K is for Kicking Bad Financial Habits to the Curb

K is for Kicking Bad Financial Habits to the Curb

Bad habits of any type can hinder your life. But bad financial habits can lead to a lifetime of stress and worry. Bad financial habits can negatively affect your short-term and long-term financial goals. Not saving money can hurt now by hindering your options to buy a new car, go on vacation, etc. But it also restricts your options for later, like having a nice home or a comfortable retirement.

Like any bad habit, kicking one to the curb takes a fair amount of practice and patience to succeed. But fixing a bad financial habit now can lead to a happier and more successful life later on. 

Here are a few common bad financial habits and some tips on how to kick them!

Impulse spending/not sticking to a budget

Impulse spending can be one of the unhealthiest “small” financial mistakes one could make. While going on a shopping spree regularly or not sticking to your grocery list at the store feels like no big deal, over time, it adds up. And things that don’t feel like a big deal often go unnoticed until it is too late. Instead, try only bringing enough cash for what is on your list next time you shop. And before you hit the purchase button when online shopping, try sleeping on it and revisiting it the next day. You may find you really didn’t need everything in your cart. Stopping your impulses isn’t always easy but with enough practice, it can become second nature. Think about the future and your long-term goals. Also, find a way to track your spending habits, this can help you review and track where your funds are going.

Using credit cards for everything and not paying the balance.

It can be easy to just charge everything and say you’ll pay it back later. And while this method is inevitable for certain purchases, it is not a sustainable way to treat all of your merchandise. Charging everything to a credit card and living with the balance is a perfect way to amass debt you can’t get rid of. Instead of doing this, save your credit cards for big purchases and emergencies. By only purchasing things you know you can pay off, you can keep your debt down and your credit score up. And when an emergency arises, know that it is a necessary debt rather than a frivolous one.
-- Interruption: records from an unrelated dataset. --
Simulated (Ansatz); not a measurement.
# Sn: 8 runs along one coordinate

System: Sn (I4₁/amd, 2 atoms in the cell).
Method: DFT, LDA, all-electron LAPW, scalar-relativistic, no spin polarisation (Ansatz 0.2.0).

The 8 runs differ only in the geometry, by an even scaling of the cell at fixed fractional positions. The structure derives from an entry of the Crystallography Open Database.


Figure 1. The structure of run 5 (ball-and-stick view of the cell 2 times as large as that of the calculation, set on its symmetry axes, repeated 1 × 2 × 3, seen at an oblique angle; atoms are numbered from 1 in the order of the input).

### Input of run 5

Not paying into a retirement account.

Saving for your future and saving for retirement are two different things. Retirement accounts are a way to grow your money, while savings accounts are a way to preserve it. And while they are both important, it is essential not to overlook saving for retirement. If your job has a 401(k), you should be making contributions, especially if the company matches. And if not, it is important to put as much towards retirement into an IRA or other type of retirement account to get a head start. Waiting too long to do so will cause unnecessary stress and it will also cause you to lose out on years of compounded interest.